Josef Albers: POEMS AND DRAWINGS  /  GEDICHTE UND ZEICHNUNGEN. New York: George Wittenborn, 1961. Second edition, with new material from the 1958 Readymade Press edition. Text in English & German. Oblong quarto. Thick printed wrappers. Frosted and printed acetate sleeve.  [68] pp. 17 poems and 22 plates printed on leaves folded in the Japanese style.  Short ink gift inscription, otherwise interior unmarked and very clean.  Tiny chips to acetate sleeve spine heel and crown. faint wear overall. A very good to nearly fine copy of this elegant production.

9.5 x 8.25 book with 17 poems and 22 plates printed on leaves folded in the Japanese style. Design and sequence by Norman Ives. In Poems and Drawings, first published in 1958, Josef Albers attempted to penetrate the meaning of art and life by the simplest, most disciplined means. This project was extremely important to Albers, who used its format to create complementary forms in both word and line that appear deceptively simple until they begin to disclose the author’s insights into nature, art, and life. Conceived as a kind of artist’s book, the publication features 22 of Albers’s refined line drawings alongside the same number of his original poems — each appearing in both English and German.

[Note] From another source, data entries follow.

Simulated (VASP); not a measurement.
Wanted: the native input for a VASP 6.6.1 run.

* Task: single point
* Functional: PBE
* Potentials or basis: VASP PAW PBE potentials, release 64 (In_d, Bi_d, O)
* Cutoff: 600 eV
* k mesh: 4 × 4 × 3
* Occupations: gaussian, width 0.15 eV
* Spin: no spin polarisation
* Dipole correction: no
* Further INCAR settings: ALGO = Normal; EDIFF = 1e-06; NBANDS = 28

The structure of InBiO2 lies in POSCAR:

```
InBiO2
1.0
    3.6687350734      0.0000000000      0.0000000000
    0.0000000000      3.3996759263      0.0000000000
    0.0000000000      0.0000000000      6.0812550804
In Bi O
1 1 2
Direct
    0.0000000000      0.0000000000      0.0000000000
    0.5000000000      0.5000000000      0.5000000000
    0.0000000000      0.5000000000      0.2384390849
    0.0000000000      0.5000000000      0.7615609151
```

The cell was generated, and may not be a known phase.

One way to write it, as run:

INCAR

Josef Albers (1888 – 1976) was a German-born American artist and educator whose work formed the basis of some of the most influential and far-reaching art education programs of the twentieth century.

Albers enrolled as a student in the Vorkurs of Johannes Itten at the Weimar Bauhaus in 1920. Although Albers had studied painting, it was as a maker of stained glass that he joined the faculty of the Bauhaus in 1922, approaching his chosen medium as a component of architecture and as a stand-alone art form. Walter Gropius, asked him in 1923 to teach in the preliminary course ‘Werklehre' of the department of design to introduce newcomers to the principles of handicrafts.

In 1925, Albers was promoted to professor, the year the Bauhaus moved to Dessau. At this time, he married Anni Albers (née Fleischmann) who was a student there. His work in Dessau included designing furniture and working with glass. As a younger art teacher, he was teaching at the Bauhaus among artists who included Oskar Schlemmer, Wassily Kandinsky, and Paul Klee. The so-called form master, Klee taught the formal aspects in the glass workshops where Albers was the crafts master; they cooperated for several years.

With the closure of the Bauhaus under Nazi pressure in 1933 the artists dispersed, most leaving the country. Albers emigrated to the United States. The architect Philip Johnson, then a curator at the Museum of Modern Art, arranged for Albers to be offered a job as head of a new art school, Black Mountain College, in North Carolina. In November 1933, he joined the faculty of the college where he was the head of the painting program until 1949.